Nashville based photographer Jessica Wardwell recently found herself in Greece for a professional project. There she discovered magic in its architecture, landscape, and people. Read on to discover her full story.
Hello! I’m Jessica Wardwell and I am a video producer and photographer living in Nashville, TN. My career started in music video production but in recent years I have started to produce more photo and video content abroad for documentaries and travel brands.
How does photography influence the way you travel and see the world around you?
I love telling stories through a series of photos. When I am in a new place, I am constantly noticing and mentally documenting all the pieces that create the story of that place. First I start to notice the smaller details, the actions happening, the emotions and the conversations. Then I take a step back and take in the bigger picture that the vignettes tell. That is how I see the world while traveling. Similarly, that is how I like to photograph new places.
What sparked your trip to Greece and how did you come to work with a tour company?
Greece is such a picturesque country, so it has always been on my list. Go Ahead Tours sent me there this summer to photograph the street life and culture I encountered during one of their organized trips. They wanted to send me based on my previous “street life” photos from trips to Israel and Cuba.
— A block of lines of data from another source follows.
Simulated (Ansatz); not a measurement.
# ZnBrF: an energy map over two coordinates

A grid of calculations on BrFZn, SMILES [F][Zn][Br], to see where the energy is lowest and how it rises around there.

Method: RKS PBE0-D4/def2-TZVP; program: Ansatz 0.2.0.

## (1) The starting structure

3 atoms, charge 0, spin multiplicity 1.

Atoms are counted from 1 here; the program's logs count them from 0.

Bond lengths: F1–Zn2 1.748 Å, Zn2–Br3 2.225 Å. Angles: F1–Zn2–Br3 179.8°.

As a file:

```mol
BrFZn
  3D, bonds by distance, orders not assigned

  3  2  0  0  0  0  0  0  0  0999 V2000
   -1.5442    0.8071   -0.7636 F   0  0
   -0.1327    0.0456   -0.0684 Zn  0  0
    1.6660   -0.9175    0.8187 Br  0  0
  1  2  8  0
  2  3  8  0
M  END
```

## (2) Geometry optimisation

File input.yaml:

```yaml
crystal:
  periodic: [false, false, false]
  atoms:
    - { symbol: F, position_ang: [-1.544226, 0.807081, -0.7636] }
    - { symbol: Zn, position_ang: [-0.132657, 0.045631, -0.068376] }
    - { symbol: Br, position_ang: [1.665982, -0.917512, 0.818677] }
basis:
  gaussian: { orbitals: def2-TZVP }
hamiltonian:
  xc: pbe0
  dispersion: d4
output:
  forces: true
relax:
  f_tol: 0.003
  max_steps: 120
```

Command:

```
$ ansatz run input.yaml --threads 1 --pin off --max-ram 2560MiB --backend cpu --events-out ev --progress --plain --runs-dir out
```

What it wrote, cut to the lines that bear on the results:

Which cities/regions did you visit? What are their biggest similarities and differences?
I visited Athens, Mykonos, Santorini and Crete and each place was so unique. They all share a rich Greek history and mythological influence, but each place’s history is completely different. Athens is a big city where locals live full-time. They also have a large immigrant population so the food scene is pretty diverse. Mykonos is built completely on tourism. The island is dry and arid; nothing grows there. Everyone who works on the island lives there during high season and then back on the mainland during the winter. Santorini is similar but they have a few industries, like volcanic wineries (my favorite)! Chania, on Crete, looks more like Italy than Greece with its Venetian inspired architecture.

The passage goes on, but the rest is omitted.